Our fieldwork goals are derived from two larger, underlying questions of our work on the Halaf period in southeastern Turkey. The first question concerns degrees of mobility in Halaf society, the second the internal structure of Halaf households. From previous excavations of Transitional Halaf and Late Halaf levels at Kazane Höyük, just outside the modern city of Şanlıurfa, but also from interpretations of sites such as Khirbet esh-Shennef and the Burnt Village at Sabi Abyad, it has become apparent that Halaf communities were more mobile than previously imagined. Our research addresses mobility on two scales, the short-term, yearly round of semi-sedentary transhumance and the longer term, periodic shift of whole settlements. We suspect that Halaf groups may have been partly sedentary and partly nomadic, with some people remaining year round in their villages and others moving out of the settlements with herds during certain times of the year. We sampled intensively well-stratified contexts at Fistikli Höyük for plant and faunal material in order to be able to assess evidence for seasonal occupation.

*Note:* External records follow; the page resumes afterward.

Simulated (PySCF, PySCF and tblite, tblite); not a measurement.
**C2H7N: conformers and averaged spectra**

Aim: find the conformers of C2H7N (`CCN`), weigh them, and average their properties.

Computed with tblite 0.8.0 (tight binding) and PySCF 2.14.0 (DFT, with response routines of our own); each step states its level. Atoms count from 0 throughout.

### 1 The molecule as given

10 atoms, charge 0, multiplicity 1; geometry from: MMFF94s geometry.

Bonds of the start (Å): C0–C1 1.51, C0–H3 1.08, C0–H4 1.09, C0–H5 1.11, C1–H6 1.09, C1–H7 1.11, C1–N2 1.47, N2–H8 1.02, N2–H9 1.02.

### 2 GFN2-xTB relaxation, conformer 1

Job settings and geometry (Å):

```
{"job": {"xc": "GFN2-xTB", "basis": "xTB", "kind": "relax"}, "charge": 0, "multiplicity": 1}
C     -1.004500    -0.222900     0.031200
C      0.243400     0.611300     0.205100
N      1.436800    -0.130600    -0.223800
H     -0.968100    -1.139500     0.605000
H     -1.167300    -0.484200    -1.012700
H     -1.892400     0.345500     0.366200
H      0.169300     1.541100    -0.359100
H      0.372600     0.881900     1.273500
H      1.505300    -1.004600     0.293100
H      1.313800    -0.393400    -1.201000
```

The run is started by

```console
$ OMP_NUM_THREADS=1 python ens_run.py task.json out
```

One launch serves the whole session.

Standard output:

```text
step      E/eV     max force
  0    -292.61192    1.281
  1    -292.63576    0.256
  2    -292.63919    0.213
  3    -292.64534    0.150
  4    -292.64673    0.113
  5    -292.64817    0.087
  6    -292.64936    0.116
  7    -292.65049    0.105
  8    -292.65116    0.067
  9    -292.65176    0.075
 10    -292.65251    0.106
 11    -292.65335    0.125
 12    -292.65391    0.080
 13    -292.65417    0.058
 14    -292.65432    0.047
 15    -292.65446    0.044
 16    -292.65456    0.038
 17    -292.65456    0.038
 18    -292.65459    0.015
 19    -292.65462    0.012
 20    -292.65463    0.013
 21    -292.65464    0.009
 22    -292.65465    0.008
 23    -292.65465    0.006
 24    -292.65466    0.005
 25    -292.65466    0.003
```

Another scale at which mobility operates is the long term. Many Halaf sites have short stratigraphic sequences, indicating that settlements were abandoned and re-established frequently. There is no indication that this was caused by major disruptions due to raids, warfare, or forced movement resulting from shortages in natural resources. Rather, we think that this was part and parcel of Halaf cultural practices. One of our research objectives was therefore to date excavated strata as precisely as possible. Present knowledge about the relative chronology of Halaf ceramics and other artifacts is insufficient for this purpose. Instead, absolute dating of well-stratified contexts is necessary for the establishment of a reliable Halaf chronology. We therefore took a large number of radiocarbon samples from different contexts at Fistikli Höyük with the goal of assessing the occupation span of the site as precisely as possible. Accelerator mass spectrometry (AMS) radiocarbon dates have given very good results, supporting our presumption of a short occupation of Fistikli Höyük.
Our second major research goal was to assess the size and composition of households in a small Halafian community. Households are best conceived of as economic units, not as kin (family) or architectural (house or co-residential) units. We define households as units that aim at producing what they consume, but that very rarely reach that goal. From such a definition it follows (1) that households strive towards independence from each other, and (2) that households are defined by sets of productive and consumptive activities. In the Halaf case, we started with the assumption that in all households some basic productive and consumptive activities occurred, but that they were not necessarily carried out in all such units with the same intensity. Already at this preliminary stage of evaluation of our excavation, we realize that this initial model needs reformulation.
To the north of Fistikli Höyük, near Zeugma/Belkis, the Euphrates breaks through several major Miocene formations. Below Zeugma, a sharp southward bend of the river created the high eastern limestone cliff on which the Crusader castle of Birecik is located. Just south of Birecik, the river valley widens and river terraces are visible. The Euphrates changes its course frequently in a meandering pattern in the floodplain. Today, the main channel is in the western half of the floodplain, at some distance from Fistikli Höyük, but it is probable that the settlement was located much nearer to its banks in Halaf times. Excavations have shown that the site is located on a natural mound, so that the cultural deposits are much shallower than originally expected.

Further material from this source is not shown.